SGX does facilitate SBL accounts by providing a ready pool of various companies' stocks for lending to interested parties. The list can be found in the CDP website. Traders cannot borrow directly, but have to do it through brokers, who probably earn a spread of >3% by borrowing these shares at 4% and then re-lending it to their clients at 7-10% varying.
I assume that readers will be familiar with the idea of margin in short-selling, which is basically putting up a certain amount of equity (own money) to assume (long or short) positions in a stock, that equals about 30-50% of total assets (stocks + cash). This is inherent in short-selling, where one is essentially borrowing the scrip. One way to think about this is that the trader is taking up broker's loans to finance the scrip borrowing, and his margin money serves as additional collateral so that should things go bad, the broker will not run into bad debt problems. And of course there is the margin call, which is basically when share prices do go counter to the trader's hopes, in which case he has to top up the margin. The problem in Singapore is that typically he has to top up margin within T+2, while sales of his stock will only yield payment at T+4. Hence it is impossible to react to margin cash call by selling one's other stocks on the same day.
It is interesting to observe what attitudes some brokers have towards short-selling. Some brokers are simply ignorant about it. Some are quite guarded eg. DBS Vickers and DMG Securities said "We do not encourage short-selling." and that was that. The local ones that offer SBL would be Kim Eng, Phillip and iOCBC. I wonder why the former two do not, since it is really lucrative. See below.

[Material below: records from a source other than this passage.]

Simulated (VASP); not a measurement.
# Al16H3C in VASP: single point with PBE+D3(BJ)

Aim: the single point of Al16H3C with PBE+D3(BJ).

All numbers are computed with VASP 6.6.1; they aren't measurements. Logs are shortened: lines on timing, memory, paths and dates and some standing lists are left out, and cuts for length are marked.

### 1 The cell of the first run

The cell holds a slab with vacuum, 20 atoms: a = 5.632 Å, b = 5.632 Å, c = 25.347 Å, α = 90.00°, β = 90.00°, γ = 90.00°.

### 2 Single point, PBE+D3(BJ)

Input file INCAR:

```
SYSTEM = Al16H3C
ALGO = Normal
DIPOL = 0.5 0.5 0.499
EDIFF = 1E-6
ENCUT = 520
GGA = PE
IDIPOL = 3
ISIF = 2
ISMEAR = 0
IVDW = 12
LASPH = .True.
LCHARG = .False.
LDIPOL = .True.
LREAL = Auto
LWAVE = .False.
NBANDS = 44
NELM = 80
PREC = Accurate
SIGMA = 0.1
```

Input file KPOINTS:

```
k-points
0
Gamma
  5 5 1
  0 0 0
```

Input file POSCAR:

The key costs and possible complications are both open and hidden. The commissions and charges are disclosed openly. The key one to watch out for is borrowing interest. This is the interest on broker's loans used to acquire the scrip, and it is exorbitant. One can be borrowing at rates from 7-10%/annum, as mentioned above, to take up short positions, and that is calculated based on total value of shares borrowed regardless of what he puts up as margin. Hence, even if the trader is not aggressive and puts up a lot of margin, the financing charges are still the same. If one was operating on the long (ie. buy) side, this charge is non-existent (if he does not borrow). Thus the only charge for the long trader is 0.3% commission. The Internet SBL short-seller pays that commission as well, and 7-10%/annum interest on top of that. Supposing one assumes an SBL short position on $100k worth of shares over three months, the financing interest will be $2500 (based on 10% financing interest) plus $600 round-trip trading commission, 5 times that of a long position which incurs only round-trip commission. And that ratio further rises if the short is held over a longer period. It is expensive to short.
The other main thing to note is the issue of scrip recall. Note that the lender has the right to recall the scrip within a T+4 period should he wish to sell the stock. Consider the following two scenarios:
(1) Stock rises, rightful owner (lender) decides to sell to take profit. SBL short-seller has to return shares and cover, sustaining losses. He then has to look for other scrip to borrow.
(2) Stock falls, rightful owner (lender) decides to sell to cut loss. SBL short-seller has to return shares. Although he makes gains, he cannot ride further on the downward momentum of the market unless he finds other scrip to borrow.
This means that the shares might well be recalled at the most inopportune time to the SBL short-seller.
There are also other miscellaneous issues like the payment of dividends, the issue of stock splits which can be pretty confusing and complicated. All this conspires to put pressure on the short-seller and inculcate a sense of siege mentality within him/her. The next article covers CFDs which ameliorate some of the abovementioned problems but also have some problems of their own.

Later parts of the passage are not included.